Kids change you in so many ways.
In my adult life “my” teams have never won a championship. I have always rooted for three teams: the Oakland Raiders, Iowa Hawkeyes (football and basketball) and the Chicago Cubs. The latter has and always will be my favorite. I painted the basement of my first house in Cubs colors. I painted their logo in one of the rooms. I have spent way too much money on Cubs stuff – jerseys, baseball cards, stuff.
The Raiders won in 1977, ’81 and ’84 – I was alive for two of those championships. The win in ’77 was 21 days before I was born and I don’t recall the wins in ’81 and ’84 as I was 3 and 6, respectively. The Cubs should have went to the World Series if it weren’t for Alex Gonzalez kicking the ball around the infield (no, it had nothing to do with Bartman). The Hawkeyes have never made it to the Final Four and were just in the Rose Bowl this year…and they were curb stomped by Stanford. I was a Colorado Avalanche fan when they won in 2001, but I was far from a life long fan like I am of the Raiders, Hawkeyes and Cubs.
I have always imagined I would empty my bank account on more memorabilia when/if the Raiders or the Cubs (especially the Cubs) won a championship. That ain’t happening.
I used to live and die with sports. I was way too invested in my teams. I somehow felt that if my teams lost is was a reflection of me. If they lost a big game, that was on me for some reason. And to that end I always figured that when/if the Raiders or the Cubs won a championship I would feel euphoric. I would want to scream and yell and make sure everyone knew that MY TEAM just won the championship.
I felt far from those feelings last night as I laid in bed watching the final out of the 2016 World Series.
My first born was at his first Cubs game before he was 3 months old.
My third child was named after the 1987 MVP – Andre “the Hawk” Dawson.
I guess I am trying to portray how serious my fandom is for the Cubbies on anyone who reads this. I have a “W” flag that I used to hang out after EVERY Cubs win. I had to let my neighbors know when the Cubs won, right?
I thought when the Cubs won the World Series I would jump for joy, drink a beer or three in celebration, be with other Cubs fans yelling and screaming – PARTYING.
That didn’t happen.
I have several baseball memories that I won’t forget:
- Shawon Dunston throwing liners across the infield that you could hang clothes from.
- Mark Grace being the only good thing the Cubs had going for them.
- Sosa and McGwire breaking the home run record in 1998. We were at a restaurant on Arapahoe road for my mom’s birthday. My dad and I watched McGwire break the record on a TV in the bar area.

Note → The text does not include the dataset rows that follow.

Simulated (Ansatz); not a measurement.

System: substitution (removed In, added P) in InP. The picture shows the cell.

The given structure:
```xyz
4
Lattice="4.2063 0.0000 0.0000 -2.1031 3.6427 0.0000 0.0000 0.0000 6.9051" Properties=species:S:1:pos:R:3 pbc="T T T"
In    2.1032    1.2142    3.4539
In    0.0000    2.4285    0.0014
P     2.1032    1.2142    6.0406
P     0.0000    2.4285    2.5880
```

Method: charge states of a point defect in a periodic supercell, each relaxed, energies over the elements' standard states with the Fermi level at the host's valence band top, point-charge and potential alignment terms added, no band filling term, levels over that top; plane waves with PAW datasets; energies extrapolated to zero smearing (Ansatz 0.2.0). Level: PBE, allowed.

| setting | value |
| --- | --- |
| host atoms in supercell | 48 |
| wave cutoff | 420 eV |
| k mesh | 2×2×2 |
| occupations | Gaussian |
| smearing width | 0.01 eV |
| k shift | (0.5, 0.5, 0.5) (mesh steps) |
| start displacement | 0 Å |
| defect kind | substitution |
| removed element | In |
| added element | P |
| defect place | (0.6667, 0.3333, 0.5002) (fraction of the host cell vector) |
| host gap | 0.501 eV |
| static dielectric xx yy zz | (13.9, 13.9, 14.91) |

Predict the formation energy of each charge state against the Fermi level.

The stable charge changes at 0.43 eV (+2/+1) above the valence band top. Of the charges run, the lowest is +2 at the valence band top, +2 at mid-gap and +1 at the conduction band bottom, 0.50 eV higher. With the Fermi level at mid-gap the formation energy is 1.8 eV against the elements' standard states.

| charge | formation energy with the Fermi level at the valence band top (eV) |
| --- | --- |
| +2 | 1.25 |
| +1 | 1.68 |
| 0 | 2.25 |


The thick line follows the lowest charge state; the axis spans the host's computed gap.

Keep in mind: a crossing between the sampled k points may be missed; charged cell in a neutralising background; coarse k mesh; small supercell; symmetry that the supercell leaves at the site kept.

- Kerry Wood struck out 20 Astros. I just happened to be at home in 1998 watching the game on WGN. I remember the weather and how hopeless the Astros looked.
- Game 7 2003 NLCS – so depressing. Kerry Wood homers and the Cubs still lose. I was at a bar watching the game. Over near Park Meadows mall. Will never forget that.
- Now I can add laying in bed, watching the 10th inning of game 7 of the 2016 World Series. Dawson had woke up crying during the rain delay and Lisa was out with friends. So I brought him into our room and laid down in bed with him on my chest. He fell back asleep. I cherish this moment more so than the Cubs winning. My last child, almost 10 months old, sleeping on my chest. These days will never happen again. Hopefully the Cubs win another one in my lifetime (I know, 108 years and all). So Dawson lay on my chest, almost snoring, as I watched Ben Zobrist drive in the winning run. I didn’t cheer. I didn’t jump up and down. I put my fist in the air and made no noise. Then went back to patting Dawson on the butt and making sure he stayed asleep.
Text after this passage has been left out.